Re: Question about NTP.CONF master and local-master commands
- From: AEF <spamsink2001@xxxxxxxxx>
- Date: Mon, 7 Jul 2008 06:30:43 -0700 (PDT)
On Jul 6, 7:44 pm, John Santos <john.san...@xxxxxxxxxxxxxxxx> wrote:
In article <3ec340fb-9aad-4166-800b-[...]
6eb395883...@xxxxxxxxxxxxxxxxxxxxxxxxxxxx>, spamsink2...@xxxxxxxxx
says...
On Jul 3, 10:37 pm, John Santos <j...@xxxxxxx> wrote:
AEF wrote:
Can you explain the point of the peer command? I still don't get that.
I think your later questions about peers stem from this, so if I
explain it adequately, I won't have to answer them :-)
Peers compare their clocks and average them. This gets a more
accurate time and converges on an accurate time more quickly
than a single client trying to sync with a server. The farther
away the server is (in hops, latency, etc., rather than in
pure physical distance, though of course physical distance
matters), the more inaccurate the clock will be. NTP attempts
to compensate for delays and variations in the round-trip time
between the clients and the servers, but on the Internet, strange
things can happen (dropped packets, routes changing due to circuits
going up an down or due to congestion, etc.) A bunch of peers at
one site can compare their clocks and average them. They can
also compare the round-trip times to the server(s) and get a
better idea of how to compensate.
If the link to the remote server goes down, the local servers,
by peering, can keep time for the local network much more
accurately than a single server could. They can compensate for
inaccurate hardware clocks, missed interrupts etc. (These things
are unlikely to affect all the local servers identically, so if
two of them notice the third is out of whack, they'll all set their
times to most closely match the 2 still in sync, and the odds are
it it will be a more accurate time.)
I'm not sure you actually want to use local-master on any of the
local servers unless you *know* that particular server has an
extremely accurate clock (like it's being set by an atomic clock
or radio time signal, rather than just by counting cycles of a
typical PC-grade clock chip, which is what most Alphas, Itaniums,
and "recent" VAXes use. I think you are better off just declaring
a bunch (3 or so) of them as peers, and letting them average
their clocks. When the link to the remote master is up, all the
local servers will sync off it anyway, so it doesn't matter if
they are local-masters or not. It's only when they've lost
contact that it matters.
Well, if the remote server goes down, and if one of them is synching
up to some (well, it's got to be some other) external NTP server, then
what's the point? I'd just have all 3 of them synched to it anyway.
[...]
But why do I need the peer commands as opposed to server commands?
[...]
If the server is down, the peers will sync with each other. If any of
them had previously synced with the server (before it went down),
they'll collectively keep better time until the server comes back.

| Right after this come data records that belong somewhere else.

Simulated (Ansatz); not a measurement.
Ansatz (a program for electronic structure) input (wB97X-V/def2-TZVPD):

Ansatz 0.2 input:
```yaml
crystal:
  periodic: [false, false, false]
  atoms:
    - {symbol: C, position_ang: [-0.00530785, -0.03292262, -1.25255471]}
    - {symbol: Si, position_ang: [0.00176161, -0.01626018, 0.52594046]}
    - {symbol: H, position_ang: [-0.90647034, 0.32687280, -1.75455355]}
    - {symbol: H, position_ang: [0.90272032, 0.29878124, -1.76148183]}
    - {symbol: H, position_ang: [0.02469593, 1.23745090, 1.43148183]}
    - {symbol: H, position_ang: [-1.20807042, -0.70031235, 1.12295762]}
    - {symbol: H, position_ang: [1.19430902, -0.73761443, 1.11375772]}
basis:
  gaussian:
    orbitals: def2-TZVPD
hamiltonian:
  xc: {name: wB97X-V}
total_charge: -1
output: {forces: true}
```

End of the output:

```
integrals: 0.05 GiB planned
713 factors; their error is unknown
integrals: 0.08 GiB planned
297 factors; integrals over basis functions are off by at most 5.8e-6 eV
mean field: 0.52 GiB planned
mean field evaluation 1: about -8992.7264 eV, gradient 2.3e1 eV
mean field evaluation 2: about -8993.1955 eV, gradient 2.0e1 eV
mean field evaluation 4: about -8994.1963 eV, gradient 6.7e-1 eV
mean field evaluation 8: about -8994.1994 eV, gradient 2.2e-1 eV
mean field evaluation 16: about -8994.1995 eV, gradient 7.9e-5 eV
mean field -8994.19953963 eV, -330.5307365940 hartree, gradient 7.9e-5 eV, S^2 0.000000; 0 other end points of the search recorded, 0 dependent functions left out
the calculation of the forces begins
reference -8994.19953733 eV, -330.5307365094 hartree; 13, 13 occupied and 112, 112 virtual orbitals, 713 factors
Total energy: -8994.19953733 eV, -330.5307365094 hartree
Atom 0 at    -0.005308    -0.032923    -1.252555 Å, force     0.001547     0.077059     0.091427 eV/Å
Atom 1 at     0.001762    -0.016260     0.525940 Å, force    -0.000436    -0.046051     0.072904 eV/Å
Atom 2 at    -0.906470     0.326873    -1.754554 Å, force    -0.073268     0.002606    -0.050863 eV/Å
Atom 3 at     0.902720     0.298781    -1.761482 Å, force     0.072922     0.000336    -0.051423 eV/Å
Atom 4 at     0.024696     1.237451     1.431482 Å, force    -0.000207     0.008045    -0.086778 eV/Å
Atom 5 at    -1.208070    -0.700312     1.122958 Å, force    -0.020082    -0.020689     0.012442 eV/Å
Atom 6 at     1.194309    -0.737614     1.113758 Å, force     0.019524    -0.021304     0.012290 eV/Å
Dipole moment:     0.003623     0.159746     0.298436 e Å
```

I tried setting up two test servers to peer each other. Just one line
each in their respective NPT.CONF files:
peer <the other server>
and nothing useful happened as far as I could tell. Perhaps I should
have waited a day or two to see if they stayed synched up. Here's what
happened:
3 Jul 18:23:46 selected new sync source 10.1.10.24, now at stratum 3
NODE15$ type ntp.conf
peer NODE08
slewalways
NODE15$ @restart ntp
%RUN-S-PROC_ID, identification of created process is 000003EA
NODE15$
%%%%%%%%%%% OPCOM 5-JUL-2008 20:10:05.64 %%%%%%%%%%%
Message from user SYSTEM on NODE15
%TCPWARE_NTP-I-ACQUIRED, acquired peer 10.1.10.181
NODE15$ type ntpserver.log;
5 Jul 20:09:33 NTPD started
5 Jul 20:10:05 acquired peer 10.1.10.181
NODE15$
%%%%%%%%%%% OPCOM 5-JUL-2008 20:18:37.60 %%%%%%%%%%%
Message from user SYSTEM on NODE15
%TCPWARE_NTP-I-LOSTCONTACT, lost contact with peer 10.1.10.181
On the other node:
NODE08$ TYPE NTPSERVER.LOG
5 Jul 20:10:20 NTPD started
NODE08$ TYPE NTPSERVER.LOG
5 Jul 20:10:20 NTPD started
Therefore, I thought I needed the local-master commands.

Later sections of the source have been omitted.